Regarding the Coptic Pronunciation in the Church Hymns – Part 3
Part 3 – Where do we stand now?
My goal in the previous two posts was to show that the movement of Irian Effendi Moftah to change the Coptic language is the major contributor in the current conflict. What we are experiencing now is confusion due to not following a specific pronunciation. The truth of the matter is, since that movement, the cantors, deacons and congregation have been in the middle. We neither use the original pronunciation nor do we follow the rules and guidelines of the fabricated one. THIS IS KEY!
This point is clear in a number of hymns, especially the ones that are known by the entire congregation of the Church. It is also evident in certain words that are repeated in almost every hymn or text used in liturgical worship.
1. Agioc In the first and second verse of the Trisagion there are several words that fall into this category.

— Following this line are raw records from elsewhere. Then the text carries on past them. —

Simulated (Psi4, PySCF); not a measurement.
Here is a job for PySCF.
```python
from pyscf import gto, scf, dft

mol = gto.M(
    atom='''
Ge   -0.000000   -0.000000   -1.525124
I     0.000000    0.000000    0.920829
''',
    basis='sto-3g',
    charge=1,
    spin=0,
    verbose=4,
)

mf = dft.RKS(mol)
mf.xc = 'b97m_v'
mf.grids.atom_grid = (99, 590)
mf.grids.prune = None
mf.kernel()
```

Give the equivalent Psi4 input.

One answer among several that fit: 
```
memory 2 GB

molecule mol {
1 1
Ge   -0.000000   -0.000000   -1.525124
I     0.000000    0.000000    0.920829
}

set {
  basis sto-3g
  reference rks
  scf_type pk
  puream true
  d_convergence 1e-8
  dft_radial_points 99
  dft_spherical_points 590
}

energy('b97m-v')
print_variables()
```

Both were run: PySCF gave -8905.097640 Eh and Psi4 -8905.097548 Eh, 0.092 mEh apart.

The first word is genne;eic. As a child I remember this word being pronounced as “Jennetees”. If I were to read it by the standards of today’s Coptic pronunciation, it would be “Genethees”. Hence the predicament! Because this hymn is chanted in every single liturgy, the cantors, deacons, and all the people know this word by heart. They never altered the sounds of this word to the fabricated Coptic. So the Egyptian congregants kept chanting what they grew up hearing even though the “rules” had changed.
You can enjoy watching Cantor Tawfik chant Agios here: https://www.youtube.com/watch?v=T6oTI55Rrq4 Listen for “jennetees”.
The second phrase is w ctaurw;ic di ymac. There are two points I want to clarify regarding this section. The first is that the word pictauroc is the Coptic word for cross. It was originally pronounced as “Bistawros,” the u being a “w’. (I will come back to that point and elaborate on it in another, more critical example). This is why you may have family members or friends with the name Bistawros. The second point is that both letters, : and D, only had one phonetic sound each. : was used solely as a “T” sound, and D as a “D” sound respectively. If you have ever wondered why your parents can’t pronounce the phrase “thank you” correctly, the answer is evident. The Egyptians never had a “th” sound in their language. So even when the Arabs came into Egypt with a “th” sound in their language, your ancestors couldn’t pronounce it. Only recently, with the immigration and education surge, have we begun to try to correct this issue. The same concept applies to the “D” sound. The Arabic language has 2 or 3 “d” sounds depending on how you interpret them. When our parents speak arabic you can only hear one.
2. A word like Ouoh. Anyone who knows the Coptic language knows that we pronounce this word as “owoh”. The emphasis here is on that middle “w” sound. If we were to read this word by today’s fabricated dialect it would sound like “oo oh”, as two separate syllables and without the “w” sound in between. However, I have never heard it being pronounced that way, neither by cantor, nor by a deacon or even a congregation member.
3. The word Cw;ic. In most parishes, till this day, this word is pronounced as “So tees”. Reading the word with today’s understanding, it should be “Sothis”. This goes back to the fact that the : in Coptic only had one sound.
4. The name of His Holiness Pope Tawadros. Ever wonder why his name isn’t pronounced Theodoros? Refer to the last sentence in the above point 3.
There are a numerous amount of examples like those mentioned above with many other sounds and letters. Please refer to Fr. Shenouda’s thesis which is linked in the first post on this subject.
Here we can see that our current use of the Coptic language in the Church isn’t accurate or standard. It is neither following the standards of the correct pronunciation or by the pseudo-coptic, but rather what most people are used to. This is what led the modern day scholars and cantors to try to “fix” the exceptions that still prevail in the current pronunciation.